Obviously, many of the leads are right here: @osnr @Alexander Obenauer @Andrés Cuervo @jonathoda @Guyren Howe @Federico Pereiro @Clemens @Christopher Shank @Orion Reed @Peter van Hardenberg @Joshua Horowitz @Paul Sonnentag @Geoffrey Litt - so it's a common ground amongst many future-of-computing folk. In other words, the community and the realisation that so many have such similar drivers and motivations is more important than the details of whether it's this or that in detail on the network. In fact, why not simply settle for "something that feels like Local-First" as having a common "vibe" in that department?
@Tom Larkworthy I must admit I'm still struggling with the idea of non-collab subsets of a Data-First philosophy... so you have use-cases where you yourself are literally the only and sole and forever-only consumer of your own work? This is hard for me to grasp. But maybe that's just me.

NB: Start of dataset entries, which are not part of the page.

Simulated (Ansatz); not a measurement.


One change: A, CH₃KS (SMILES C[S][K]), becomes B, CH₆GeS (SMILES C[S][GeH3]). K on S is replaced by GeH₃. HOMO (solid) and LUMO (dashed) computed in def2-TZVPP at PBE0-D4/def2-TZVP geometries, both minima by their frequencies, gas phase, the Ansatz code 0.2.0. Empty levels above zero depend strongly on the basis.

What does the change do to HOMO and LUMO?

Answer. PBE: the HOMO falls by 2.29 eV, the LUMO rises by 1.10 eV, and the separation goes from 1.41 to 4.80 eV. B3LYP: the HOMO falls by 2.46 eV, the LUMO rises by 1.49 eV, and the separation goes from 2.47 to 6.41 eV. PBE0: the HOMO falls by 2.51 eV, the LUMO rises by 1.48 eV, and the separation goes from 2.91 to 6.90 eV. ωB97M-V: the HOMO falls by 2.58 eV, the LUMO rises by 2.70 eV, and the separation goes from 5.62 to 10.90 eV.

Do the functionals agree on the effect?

And git as an alternative to Local-First is something I really need to process on. I'm finding all this, well, surprising!
Chris Gebhardt has got me thinking about immutable content on the net, which seems to be related to @Guyren Howe’s comments above. The Noosphere project had something along these lines also. Again, I'm processing.... 🤔
@Christopher Shank I've moved Folk Canvas up with the others in the article in the light of the network stuff you linked to. I'm really excited to see what you come up with in that area!
g
I think economic incentives in the development of technology have strongly favoured big business. We want to write large apps with lots of users that can run efficiently on AWS. But computing is staggeringly cheap. If we are willing to entertain “inefficiency”, we can make small business and individual user software in very different ways to what we do now. This and other aspects of the economics of all this lead me to believe that our default when storing data is that it is a write-only store. The “current” version of a row is the one with the latest timestamp. It is easy enough to roll event sourcing into this. We already “store” incoming requests — in the stupid text log file, if nowhere else. If instead, we store full, structured inputs to each request coming into a system in a database table (because we’re all about relations), then we arrive at the results of an input to a system are the results of triggers on those inputs. Step back, and consider the larger picture: every state the system was ever in can be reviewed. Every input to the system is recorded, and every state transition. Now, we circle back to small business software, and to my other bugbear: we don’t make software for non-developers to solve their own problems. But if you put a FileMaker-like interface in front of that write-only store, and you think about augmenting that UI with tools to explore its history, I think you really have something. Future of programming? Give me this system, with a Datalog query interface, and I can replace most of what I do in a traditional programming language with queries. Traditional programming is relegated to side-effecting or efficiency-concerned stuff.
t
I must admit I'm still struggling with the idea of non-collab subsets of a Data-First philosophy... so you have use-cases where you yourself are literally the only and sole and forever-only consumer of your own work?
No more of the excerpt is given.